Playing the Greats:
Stan Smith

By Allen Fox, Ph.D.


Stan Smith regularly disciplined himself with sprints to improve his ability to close the net.

The lesson to be learned from the career of Stan Smith is that a simple game plan with little variation or adaptability can be extremely effective if it is executed well. Having many strategic options is not always a blessing. A plan where the player makes few decisions can improve execution by allowing him to concentrate fully on forcing his simple plan home.

Stan was at his prime in the early 1970's, when he won the US championship (1971) and Wimbledon (1972). As dedicated a work-horse as Roy Emerson, Stan was not as good an athlete as Emerson but was more a disciplined technician.

Where Emerson might spend hours simply running and smacking the ball, Stan would spend his time practicing his serve or working in exacting detail on the intricacies of some other stroke.

The first time I ever saw Stan he was about seventeen years old and all alone on a back court at the Los Angeles Tennis Club practicing his serve and volley. He was hitting serves and following each serve with a full-speed sprint all the way to the net.

For normal mortals it is boring enough to just practice serves all by oneself. It is worse running forward a few steps after each serve. But running all the way to net after every single serve is cruel and unusual punishment. Few players had the discipline to do it, but Stan was nothing if not disciplined.

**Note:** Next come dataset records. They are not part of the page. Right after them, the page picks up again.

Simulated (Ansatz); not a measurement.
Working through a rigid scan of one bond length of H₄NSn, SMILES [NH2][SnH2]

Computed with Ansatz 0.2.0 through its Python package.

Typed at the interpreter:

Stan was one of the best of all time in putting away the first volley.

Stan, of course, was working not only on his delivery, but also on the speed of his acceleration forward so he could get into the net quickly. In later years this paid him substantial dividends, because he was one of the best of all time at closing into the net so he could immediately put the ball away.

Stan was extremely aggressive. He came to net often and fast after both first and second serves, and at any other opportunity. He lacked finesse. His hands were strong but not supple.

In fact Stan was the un-McEnroe, often miss-hitting volleys, but having managed to get in very close to the net, Stan was able to put the ball away anyway. He roared into the net at high speed and woe unto the opponent who hit slow, hanging balls. Stan was on top of the net in an instant to bury these.

Stan was able to play close to the net because of his size, ability to jump, and his great overhead. Stan was 6' 4" tall and an excellent basketball player. For his size he was quite quick and a terrific jumper. If you lobbed and Stan managed to reach the ball (which he was very likely to do) you were virtually sure to lose the point.

His overhead was so devastating it could cause you to give up hope.

 

I played Stan many times and his fearsome overhead was a particular problem to me. When I was attacked at the net and found myself too far off court or off balance to hit a reasonable passing shot, my normal response was to throw up a sky-high lob and force my opponent to hit an overhead deep in the court off the bounce. From there I was quite good at scrambling back the overhead and continuing the point.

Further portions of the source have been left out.